THE City was wrong-footed again today by shock figures showing inflation remained stubbornly above expectations last month.
The Consumer Prices Index rate of inflation held steady at 1.8% in July, unchanged from June, confounding forecasts of a drop to 1.5%.
It caught the City by surprise and suggested its fears of a dangerous bout of deflation were overdone.
It also called into question the decision by the Bank of England to pump yet more money into the economy, to stop inflation falling too far below the 2% target.
The Bank extended its quantitative easing programme by £50 billion to £175 billion early this month.
Governor Mervyn King warned inflation will be “volatile” but added that it was “more likely than not” that it will fall below 1% this year.
Gordon Brown and Alistair Darling have also warned that deflation is a major threat to the economy.

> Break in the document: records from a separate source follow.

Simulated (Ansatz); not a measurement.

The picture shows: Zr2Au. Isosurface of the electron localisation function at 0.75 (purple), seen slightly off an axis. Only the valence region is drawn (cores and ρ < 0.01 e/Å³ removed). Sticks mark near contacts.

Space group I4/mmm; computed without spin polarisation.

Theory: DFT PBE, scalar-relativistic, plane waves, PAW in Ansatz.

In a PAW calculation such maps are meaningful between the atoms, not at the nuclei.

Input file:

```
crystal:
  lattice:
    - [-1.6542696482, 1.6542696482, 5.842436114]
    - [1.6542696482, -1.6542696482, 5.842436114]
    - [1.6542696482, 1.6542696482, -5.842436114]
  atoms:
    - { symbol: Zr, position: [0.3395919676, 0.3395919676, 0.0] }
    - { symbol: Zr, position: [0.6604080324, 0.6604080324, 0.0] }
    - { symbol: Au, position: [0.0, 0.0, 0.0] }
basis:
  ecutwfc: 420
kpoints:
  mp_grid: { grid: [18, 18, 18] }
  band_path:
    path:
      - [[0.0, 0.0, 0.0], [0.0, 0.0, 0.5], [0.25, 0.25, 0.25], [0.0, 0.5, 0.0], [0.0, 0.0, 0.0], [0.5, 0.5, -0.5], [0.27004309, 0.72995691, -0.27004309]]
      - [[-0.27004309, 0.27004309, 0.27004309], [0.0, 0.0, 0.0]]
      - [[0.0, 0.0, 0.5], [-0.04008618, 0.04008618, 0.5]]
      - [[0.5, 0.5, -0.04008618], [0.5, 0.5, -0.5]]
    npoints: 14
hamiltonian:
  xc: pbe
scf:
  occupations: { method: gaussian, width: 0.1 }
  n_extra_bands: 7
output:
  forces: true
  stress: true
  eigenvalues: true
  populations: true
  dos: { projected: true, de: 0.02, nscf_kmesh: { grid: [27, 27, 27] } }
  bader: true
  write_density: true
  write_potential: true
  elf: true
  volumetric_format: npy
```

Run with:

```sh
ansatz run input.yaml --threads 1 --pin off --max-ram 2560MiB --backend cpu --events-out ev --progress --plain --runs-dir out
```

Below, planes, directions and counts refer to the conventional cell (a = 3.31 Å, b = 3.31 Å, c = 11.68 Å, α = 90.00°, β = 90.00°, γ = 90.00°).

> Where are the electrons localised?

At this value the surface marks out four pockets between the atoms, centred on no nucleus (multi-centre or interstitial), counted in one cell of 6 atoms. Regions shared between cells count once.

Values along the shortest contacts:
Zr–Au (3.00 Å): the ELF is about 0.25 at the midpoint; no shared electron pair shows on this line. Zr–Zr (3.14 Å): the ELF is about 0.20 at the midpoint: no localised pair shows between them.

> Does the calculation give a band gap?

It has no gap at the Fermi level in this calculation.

But analysts at Credit Suisse said: “The UK economy may have many problems — deflation isn't one of them.” Although inflation remains on a downward path — it has fallen from 5.2% in September and looks set to hit 1% or lower in the coming months — its “stickiness” could mean the Bank is forced to withdraw the money it has pumped into the economy sooner than expected.
Economists also warned interest rates could start going up in early 2010 to bring inflation back under control should it start to rise sharply. Such a move could damage the economic recovery and plunge the UK back into recession.
David Page of Investec said: “The Bank will try to look through this temporary volatility. We envisage a subdued inflation background over the coming years. But we also expect the Bank to start tightening policy from early next year.”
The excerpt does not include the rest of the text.